The search for the fleeting documentation of live theatre and performances just became easier with the launch of the interactive, digital Cuban/Latino Theater Archive (http://scholar.library.miami.edu/archivoteatral/). In this initial phase the archive draws on the works, both written texts and live-art performance, of theatre practitioners. The site contains over 2,000 images of photographs, video recordings, sketches for costumes and stage design, program notes, director’s notebooks, and newspaper clippings.
“The challenge we set out to solve was to create a coherent framework for documentary material based on the complex relationships in live theater”, says Dr Lillian Manzor, director of the archive and associate professor in foreign languages and literatures at the University of Miami.
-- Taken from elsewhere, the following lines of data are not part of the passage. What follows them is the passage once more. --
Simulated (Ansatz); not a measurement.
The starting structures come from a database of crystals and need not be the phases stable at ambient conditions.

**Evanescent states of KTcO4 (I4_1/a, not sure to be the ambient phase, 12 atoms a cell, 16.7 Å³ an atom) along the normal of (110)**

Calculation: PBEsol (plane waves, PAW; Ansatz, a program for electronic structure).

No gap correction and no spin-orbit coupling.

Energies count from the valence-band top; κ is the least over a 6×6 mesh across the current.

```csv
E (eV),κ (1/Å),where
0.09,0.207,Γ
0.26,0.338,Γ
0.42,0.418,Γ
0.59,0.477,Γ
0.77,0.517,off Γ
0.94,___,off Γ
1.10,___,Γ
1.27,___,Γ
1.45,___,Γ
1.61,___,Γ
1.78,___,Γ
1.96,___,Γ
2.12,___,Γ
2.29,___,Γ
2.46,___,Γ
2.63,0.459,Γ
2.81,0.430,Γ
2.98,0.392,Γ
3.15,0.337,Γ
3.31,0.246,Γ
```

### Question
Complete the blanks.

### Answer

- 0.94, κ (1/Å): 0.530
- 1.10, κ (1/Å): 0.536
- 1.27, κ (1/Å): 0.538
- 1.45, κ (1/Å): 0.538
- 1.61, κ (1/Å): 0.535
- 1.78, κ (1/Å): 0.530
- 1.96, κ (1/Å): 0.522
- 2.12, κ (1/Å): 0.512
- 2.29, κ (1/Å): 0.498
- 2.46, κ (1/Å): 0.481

The digital archive opens up a new approach for theatre researchers and artists. They can discover the relationships between productions, writers, directors, actors, texts, and theatre companies, and the related documentary material that is scattered across personal and institutional collections. A development feature of the archive is the Web-Scenes/Red-escenas that are interpretative, critical, multi-media essays on different aspects of theatrical production.
The focus is on Greater Cuba, a term for the island and the diaspora which, as Dr. Manzor explains, “suggests the ‘border zone’ in which citizenship is reformulated as a result of the encounter between competing national jurisdictions and the global economy.”
The digital archive continues to grow and, like theatre, aims to be collaborative. The database and web-scene platforms are available to other communities of Latino/a scholars and artists interested in the preservation of live theater and performance as intangible cultural heritage. The archive is being developed with the collaboration and feedback from theater practitioners, theatre scholars, librarians, artists, and scientists in the US, and independent collaborators in Cuba. The development of the Cuban/Latino Theater Archive was supported by a fellowship from the University of Miami Libraries.